A private company has taken astronauts into space for the first time ever. Once a cold war battleground, space exploration is now big business. European scientists say mining the moon could be a reality in as little as five years.
“Not only is it feasible to mine the moon but I think it’s going to happen [within 20 years] and it’s going to be economically profitable,” said Dr Phil Metzger, who spent 30 years at NASA as an engineer and a physicist.
We’ve exploited earth to the detriment of our environment and our cultural heritage, so is the answer to look skyward? Private companies like the Asteroid Mining Corporation or Moon Express think so. They’re all in the game of off-earth resources.
So can we do it? Or is moon mining sheer lunacy?
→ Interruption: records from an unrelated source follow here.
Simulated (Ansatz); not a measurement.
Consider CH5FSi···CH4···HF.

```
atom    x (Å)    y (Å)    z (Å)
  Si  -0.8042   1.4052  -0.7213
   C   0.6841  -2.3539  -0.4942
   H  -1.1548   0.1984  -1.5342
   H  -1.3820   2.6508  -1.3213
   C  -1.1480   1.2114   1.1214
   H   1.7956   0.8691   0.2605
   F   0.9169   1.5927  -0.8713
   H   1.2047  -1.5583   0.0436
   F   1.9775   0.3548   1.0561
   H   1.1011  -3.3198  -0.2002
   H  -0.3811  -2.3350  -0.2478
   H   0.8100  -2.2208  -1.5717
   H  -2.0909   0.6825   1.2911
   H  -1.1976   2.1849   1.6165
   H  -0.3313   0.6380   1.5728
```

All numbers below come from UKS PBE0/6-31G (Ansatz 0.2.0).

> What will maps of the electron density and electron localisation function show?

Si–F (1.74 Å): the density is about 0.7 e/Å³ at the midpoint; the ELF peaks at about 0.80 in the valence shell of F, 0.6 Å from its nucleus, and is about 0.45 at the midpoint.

This week on The Case we’re looking at the three things we need to understand when it comes to mining the moon: what we would mine for, if it could be sustainable and how it would be governed.
What would we mine for?
Dr Metzger says first, we would mine water. The ice on the moon can be melted into h2o and then split, extracting the hydrogen to make rocket fuel, which means we could put a petrol station on the moon.
“If you have spacecraft landing and launching off the moon then you can refuel when you’re there,” Dr Metzger said.
Dr Metzger co-founded NASA’s KSC Swamp Works lab, which focuses on technologies for planetary surfaces including mining, manufacturing and construction using space resources. He has now been funded by NASA for inventing a new method to mine moon water. Dr Metzger says fuelling up in space would mean smaller rockets, plus much cheaper and further space exploration.
There’s also a lot of helium 3 on the moon - that’s fuel for waste free nuclear energy. Not to mention gold, platinum, rare-earth elements and a whole heap of other materials that can be used in next generation electronics. Like massive antennas, made in space from moon materials.
“We could put the entire computing industry in space and all the energy demands can be put off our planet,” Dr Metzger told The Feed.
So...Could it be sustainable?
Dr Metzger says if the energy sector is also in space, then by the end of the century we could halve our industrial footprint.
“We can unload the planet,” he said.
Science philosopher Annie Handmer from Sydney University says that’s one way of looking at it.
“Is it better that we go and mine on the moon or on asteroids rather than mining on sites where there’s say, cultural heritage, because as far we know there is no life on the moon, there isn’t life on asteroids, so what are we destroying?” she said.
On the other hand, she says we can consider space as we consider Antarctica: a pristine wilderness.
“Then in that sense you give it value for humans in being a wilderness, then it's natural to say it needs to be protected.”
“The deeper question is about what sort of society do we have? A society that requires us to keep mining things, a society that’s very hungry for resources, might not be a good long term plan,” she said.
What happens if we pollute the moon? Or damage the moon craters that carry millennia worth of scientific history and evidence? Can we avoid repeating what we did on the earth, if we have the foresight?
How would it be governed?
Is it even actually legal? In short - kind of.
There are no legally binding international treaties that explicitly prevent mining the moon. Under the 1967 Outer Space Treaty, no country can claim sovereignty over the moon or any bit of space, but space is declared free for exploration and use. The 1979 Moon Agreement goes further, stating “the moon and its natural resources are the common heritage of mankind” and “the exploitation” of them should be governed by an international regime.
But neither Russia, China or the US signed the Moon Agreement. The US has recently gone further, with US President Donald Trump signing an executive order basically saying it’s finders keepers when it comes to moon resources.
“The US wants companies to be able to say to shareholders ‘if we mine this thing, we get to keep the profits’,” Annie Handmer said.
NASA has also released a set of standards around moon activities including mining, known as the Artemis Accords.
The Verdict
Mining the moon might be plausible, even legal. And it could even help us avoid further destroying earth. But with private companies leading the charge, there is a lot of profit at play and history is littered with examples of pillaging for profit in truly awful ways.
At the same time, profit has pushed exploration, science and technology to where it is now. The question is: have we as a civilisation learned from the mistakes of our past?
I’m ideologically opposed to mining the moon, though I can’t deny that it could do a lot of good. But that’s only if it is actually a giant leap for all humankind and not just to line the pockets of billionaires and their shareholders.